Writing huve ge Sets() to disk

Tim Peters tim.peters at gmail.com
Mon Jan 10 18:36:09 EST 2005


[Tim Peters]
>> As I mentioned before, if you store keys in sorted text files,
>> you can do intersection and difference very efficiently just by using
>> the Unix `comm` utiltity.

[Martin MOKREJŠ]
> Now I got your point. I understand the comm(1) is written in C, but it still
> has to scan file1 once and file2 n-times, where n is a number of lines
> in file1, right? Without any index ... I'll consider it, actually will test,
> thanks!

`comm` is much more efficient than that.  Note that the input files
have to be sorted.  Then, in a single pass over both files (not 2
passes, not 3, not n, just 1), it can compute any subset of these
three (do `man comm`):

1. The words common to both files.
2. The words unique to "the first" file.
3. The words unique to "the second" file.

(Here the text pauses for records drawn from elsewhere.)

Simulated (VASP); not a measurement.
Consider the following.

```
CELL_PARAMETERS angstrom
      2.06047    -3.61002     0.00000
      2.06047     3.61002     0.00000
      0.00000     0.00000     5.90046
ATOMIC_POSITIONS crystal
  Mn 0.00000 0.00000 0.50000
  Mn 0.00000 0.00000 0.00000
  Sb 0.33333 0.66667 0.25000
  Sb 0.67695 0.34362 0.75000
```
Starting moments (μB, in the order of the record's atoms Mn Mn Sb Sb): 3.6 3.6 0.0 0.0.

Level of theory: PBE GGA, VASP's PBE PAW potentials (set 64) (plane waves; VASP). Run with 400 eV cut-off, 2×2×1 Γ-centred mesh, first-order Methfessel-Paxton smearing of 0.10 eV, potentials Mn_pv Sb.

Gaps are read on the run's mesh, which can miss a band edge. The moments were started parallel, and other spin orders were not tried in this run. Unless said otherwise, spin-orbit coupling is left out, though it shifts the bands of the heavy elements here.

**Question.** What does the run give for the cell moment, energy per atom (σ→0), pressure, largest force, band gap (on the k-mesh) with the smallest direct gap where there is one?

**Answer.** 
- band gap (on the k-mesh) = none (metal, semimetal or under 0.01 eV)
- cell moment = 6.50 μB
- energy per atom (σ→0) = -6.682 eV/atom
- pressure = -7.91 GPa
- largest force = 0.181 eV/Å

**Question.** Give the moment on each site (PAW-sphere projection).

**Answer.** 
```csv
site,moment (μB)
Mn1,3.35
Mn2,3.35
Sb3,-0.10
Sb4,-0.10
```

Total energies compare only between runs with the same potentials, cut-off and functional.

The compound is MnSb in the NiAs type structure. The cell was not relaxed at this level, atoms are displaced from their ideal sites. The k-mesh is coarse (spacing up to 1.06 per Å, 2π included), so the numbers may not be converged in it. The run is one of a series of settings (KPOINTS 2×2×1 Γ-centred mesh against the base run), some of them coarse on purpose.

It's essentially just doing a merge on two sorted lists, and how it
works should be obvious if you give it some thought.  It takes time
proportional to the sum of the lengths of the input files, and nothing
*can* be faster than that.

> I was really hoping I'll get an answer how to alter the indexes for dictionaries
> in python.

Sorry, I don't have a guess for what that might mean.

> You convinced me not to even try to construct to theoretical dictionary,
> as it will take ages just to create. Even if I'd manage, I couldn't
> save it (the theoretical and possibly not even the dict(theoret) - dict(real)
> result).

Worse, it didn't sound like a good approach even if you could save it.

> Still, before I give the whole project, once more:
> 
> I'll parse some text files, isolates separate words and add them to
> either Set(), list, dict, flatfile line by line.
>
> Depending on the above, I'll compare them and look for those unique
> to some "language". I need to keep track of frequencies used
> in every such language,

Frequencies of what?  "A language" here can contain some words
multiple times each?

> so the dict approach would be the best.  The number stored as a value vould
> be a float ^H^H^H^H^H^H Decimal() type - very small number.

Integers are the natural type for counting, and require less memory
than floats or decimals.

> Once more, I expect to have between E4 or E5 to E8??? words
> stored in 20 dictionaries (remember words of sizes in range 1-20?
> Every of those 20 dictionaries should be, I believe, indexed just once.
> The indexing method should know all entries in a given file are of same
> size, i.e. 5 chars, 15 chars, 20 chars etc.

I think you're making this more complicated than it needs to be.

> I already did implement the logic to walk through those 20 different
> dictionaries from language a and from language b and find uout those
> unique to a or common to both of them. Why I went to ask on this list
> was to make sure I took right approach. Sets seemed to be better solution
> for the simple comparison (common, unique). To keep track of those
> very small frequencies, I anyway have to have dictionaries. I say
> that again, how can I improve speed of dictionary indexing?
> It doesn't matter here if I have 10E4 keys in dictionary or
> 10E8 keys in a dictionary.

What reason do you have for believing that the speed of dictionary
indexing is worth any bother at all to speed up?  Dict lookup is
generally considered to be extremely fast already.  If you're just
*guessing* that indexing is the bottleneck, you're probably guessing
wrong -- run a profiler to find out where the real bottleneck is.